Tuesday, August 26, 2008


As the Democratic National Convention gets underway I'm reminded of how the presidential race is really a popularity contest. If a candidate can say enough of the right things to sway enough of the voters to his side, he wins! (whether or not he really means what he says is another matter). So over the span of a few months, two candidates bicker back and forth about petty issues and highlight slip ups in one another's speeches in attempts to make a headline or be the top story on the news--essentially to be noticed more than the other guy. As in the game of presidential campaigning, the popularity game can have only one winner.

As a public figure, being in front of people - having them hang on every word that comes out of your mouth - is a drug. For many, being on stage is an adrenaline rush. It feels good to have people follow you, look up to you, and actually DO the very things you suggest they do. Yet, that's not our calling as followers of Jesus.

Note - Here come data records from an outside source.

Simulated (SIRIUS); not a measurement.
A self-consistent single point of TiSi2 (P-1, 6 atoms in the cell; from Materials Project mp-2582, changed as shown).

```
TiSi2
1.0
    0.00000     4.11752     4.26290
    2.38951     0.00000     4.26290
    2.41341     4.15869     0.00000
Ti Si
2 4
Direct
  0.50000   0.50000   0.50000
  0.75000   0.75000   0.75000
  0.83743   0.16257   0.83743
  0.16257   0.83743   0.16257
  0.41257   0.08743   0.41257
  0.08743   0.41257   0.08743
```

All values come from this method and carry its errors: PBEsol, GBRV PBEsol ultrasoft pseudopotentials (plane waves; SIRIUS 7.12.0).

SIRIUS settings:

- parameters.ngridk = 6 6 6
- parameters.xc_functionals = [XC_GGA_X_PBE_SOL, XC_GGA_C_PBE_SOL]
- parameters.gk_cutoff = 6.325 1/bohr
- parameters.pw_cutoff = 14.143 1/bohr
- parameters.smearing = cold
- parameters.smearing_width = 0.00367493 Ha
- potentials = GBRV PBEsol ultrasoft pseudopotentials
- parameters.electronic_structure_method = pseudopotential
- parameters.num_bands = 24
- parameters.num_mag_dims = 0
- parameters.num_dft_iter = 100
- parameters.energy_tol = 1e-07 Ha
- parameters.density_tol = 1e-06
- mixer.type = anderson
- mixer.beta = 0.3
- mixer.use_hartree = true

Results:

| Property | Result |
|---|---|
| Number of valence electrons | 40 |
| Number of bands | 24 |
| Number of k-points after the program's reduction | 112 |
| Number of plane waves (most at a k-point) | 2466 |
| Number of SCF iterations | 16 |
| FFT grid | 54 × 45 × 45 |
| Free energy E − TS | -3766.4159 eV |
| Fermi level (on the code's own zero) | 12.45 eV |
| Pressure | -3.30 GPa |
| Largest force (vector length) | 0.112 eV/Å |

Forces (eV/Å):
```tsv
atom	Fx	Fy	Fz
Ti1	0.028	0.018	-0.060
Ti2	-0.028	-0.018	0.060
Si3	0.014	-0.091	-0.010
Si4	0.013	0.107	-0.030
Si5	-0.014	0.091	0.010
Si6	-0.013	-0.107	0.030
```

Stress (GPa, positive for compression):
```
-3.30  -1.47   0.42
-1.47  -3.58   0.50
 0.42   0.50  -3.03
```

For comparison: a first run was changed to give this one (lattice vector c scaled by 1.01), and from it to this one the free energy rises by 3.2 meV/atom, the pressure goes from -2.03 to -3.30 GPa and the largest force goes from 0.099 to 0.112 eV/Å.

In John 1:35-37 we find an outspoken prophet named John the Baptist who has a few followers of his own. His message is powerful and he looks a bit weird (camel hair?), so he's certain to attract a few people. Yet, when Jesus shows up on the scene, John has no problem surrendering his popularity. At the moment he sees Jesus John points him out to his followers and what do they do? They turn away from John and begin to follow Jesus!

To have someone stop following you and start following someone else is a blow to a politician's career. Yet John willingly gives up his popularity in order to make Jesus popular.

The Scriptures reiterate over and over how much Jesus is the only person we can truly trust with our devotion and our lives. And yet our experience is that many, even those who consider themselves Christians, call people to follow them instead of Jesus. Some pastors ask their congregations to follow them (almost blindly at times). Some sermons have very little to do with Jesus and much more to do with the pastor's agenda. It's as if people are engaged in a popularity contest with Jesus, yet as history demonstrates, it's always Jesus who comes out on top.

It's been said if there is one person who does not have a Messiah-complex it is the Messiah, Jesus. And yet it's Jesus who calls people from every corner of the world, from every stage of life, from every economic class to follow him. I would argue that Jesus does this because he knows that his life - the very life of God - is the best thing for us to enter into. It's the most real and authentic adventure anyone has ever gone on, and everyone's invited to go on it.

So as we seek to enter this life, we have to give up our desire for popularity. If we don't, we're only competing with the most popular person in the history of the world, and we all know how that will turn out.